Hi all,
Roan, thanks for the even-handed treatment on this subject. More inline:
On Fri, Aug 17, 2012 at 12:45 PM, Roan Kattouw roan.kattouw@gmail.com wrote:
Specifically, in the thread where Ryan called out MZ, the question "but what are you doing to fix this?" was repeated in some form or other in three posts (2 by MZ, one by Michel) before Daniel said he was working on it and Ryan posted the above. On the original thread, there were suggestions as to how the links could be fixed, but no one in ops responded to those posts, or acknowledged them, or even acknowledged that it's something that should be worked on until Daniel and Ryan did that just now. MZ's post complained about a lack of communication from ops about issue #2, and the response to it was a more active lack of communication from ops about issue #2.
When the question "shouldn't someone being doing something about X?" comes up on this mailing list, where X is a well-defined bug or problem with our infrastructure, it should go into Bugzilla (even if it also exists in RT, which people outside of WMF should feel free to pretend doesn't exist).

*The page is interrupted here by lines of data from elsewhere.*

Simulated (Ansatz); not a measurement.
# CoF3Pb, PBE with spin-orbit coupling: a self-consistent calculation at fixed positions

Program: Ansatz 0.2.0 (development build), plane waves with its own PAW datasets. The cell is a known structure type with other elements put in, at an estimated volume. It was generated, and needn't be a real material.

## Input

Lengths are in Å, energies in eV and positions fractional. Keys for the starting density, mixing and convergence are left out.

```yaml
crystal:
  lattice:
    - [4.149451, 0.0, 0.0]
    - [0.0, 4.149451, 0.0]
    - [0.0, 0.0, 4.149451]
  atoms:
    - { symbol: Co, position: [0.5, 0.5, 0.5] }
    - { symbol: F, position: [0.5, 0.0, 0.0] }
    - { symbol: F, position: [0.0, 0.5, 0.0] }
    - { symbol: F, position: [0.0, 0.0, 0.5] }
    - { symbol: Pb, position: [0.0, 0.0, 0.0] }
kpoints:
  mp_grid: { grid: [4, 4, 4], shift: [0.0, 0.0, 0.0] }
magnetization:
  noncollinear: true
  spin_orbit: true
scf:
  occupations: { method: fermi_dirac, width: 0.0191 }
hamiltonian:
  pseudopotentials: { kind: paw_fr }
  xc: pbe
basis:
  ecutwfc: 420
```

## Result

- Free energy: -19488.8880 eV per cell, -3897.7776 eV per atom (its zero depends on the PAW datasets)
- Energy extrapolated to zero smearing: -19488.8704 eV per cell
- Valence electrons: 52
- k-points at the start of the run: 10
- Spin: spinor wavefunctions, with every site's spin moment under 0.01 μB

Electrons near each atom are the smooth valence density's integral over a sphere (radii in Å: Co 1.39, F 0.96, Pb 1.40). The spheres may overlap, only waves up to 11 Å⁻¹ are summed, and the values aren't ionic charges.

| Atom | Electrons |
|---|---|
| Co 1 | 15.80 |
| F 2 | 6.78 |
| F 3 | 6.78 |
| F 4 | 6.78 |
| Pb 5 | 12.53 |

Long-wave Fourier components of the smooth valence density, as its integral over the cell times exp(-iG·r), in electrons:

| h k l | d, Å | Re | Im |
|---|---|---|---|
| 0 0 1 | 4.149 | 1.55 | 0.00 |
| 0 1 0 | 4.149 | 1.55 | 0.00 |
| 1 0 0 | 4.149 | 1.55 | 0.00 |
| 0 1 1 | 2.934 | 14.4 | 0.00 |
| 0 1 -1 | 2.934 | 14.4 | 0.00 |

Hostile behavior has no place on this list and calling it out is a good thing.
We should be thoughtful about how we call people out, and lead by example. We shouldn't fight fire with fire.
But what happened here is an anti-pattern that I've seen around here before: when someone says something in an inappropriate way, people call them out on it (which is good), but subsequently refuse to discuss the substance of what was said, to the point where whenever it's brought up it's either ignored or the conversation is steered back to the inappropriate behavior.
I'm not sure you've identified which part is the anti-pattern. The anti-pattern is ignoring the polite requests to fix things, and having an all-hands-on-deck response when someone lobs a grenade. I'm not terribly motivated to tease out "the real issue" when someone lobs a grenade, and I suspect other people are the same.
Now, when someone lobs a grenade after several polite requests, and it looks like "yeah, we should have dealt with that", at a minimum, go back and find the polite request, and respond to *that*. That's still rewarding the grenade lobber a little bit, but acknowledging the way we prefer to get requests.
In this case it was eventually addressed after repeated questions from multiple people, but that hasn't always happened. I've been in a situation where I wrote overly aggressive criticism and got called out on it, which is fair, but the substance of the criticism was never addressed and because the subject is apparently tainted, reviving the discussion is futile. I tried, and it went straight back to everyone piling on me for how hostile I'd been, so I gave up.
I think there's a pretty big difference if the person apologizes or digs their heels in about the original rudeness. If the person apologizes, drop it already. If someone else who hasn't been rude raises it, respond.
In the case of a "poisoned" thread, just start a new thread politely. In this case, Brian *almost* pulled it off with his incredibly constructive message. If he had changed the subject line, I could have jumped all over you for threadjacking. ;-)
But what pisses me off is that it's apparently impossible to get people to discuss real issues once they're tainted with inappropriate communication. That's unhealthy and needs to stop. So by all means, call people out on hostility. But don't ignore stifle discussion about real problems.
I don't think the ends justify the means in the vast majority of poisoned threads.
I think this thread ("Can we make an acceptable behavior policy?") is poisoned by the fact that MZ was specifically called out here, especially because I think this particular offense here was relatively mild. So I'd prefer to just chill on this for a while. However, I think it would be a good idea for us to discuss this topic later on when we have some distance from this thread.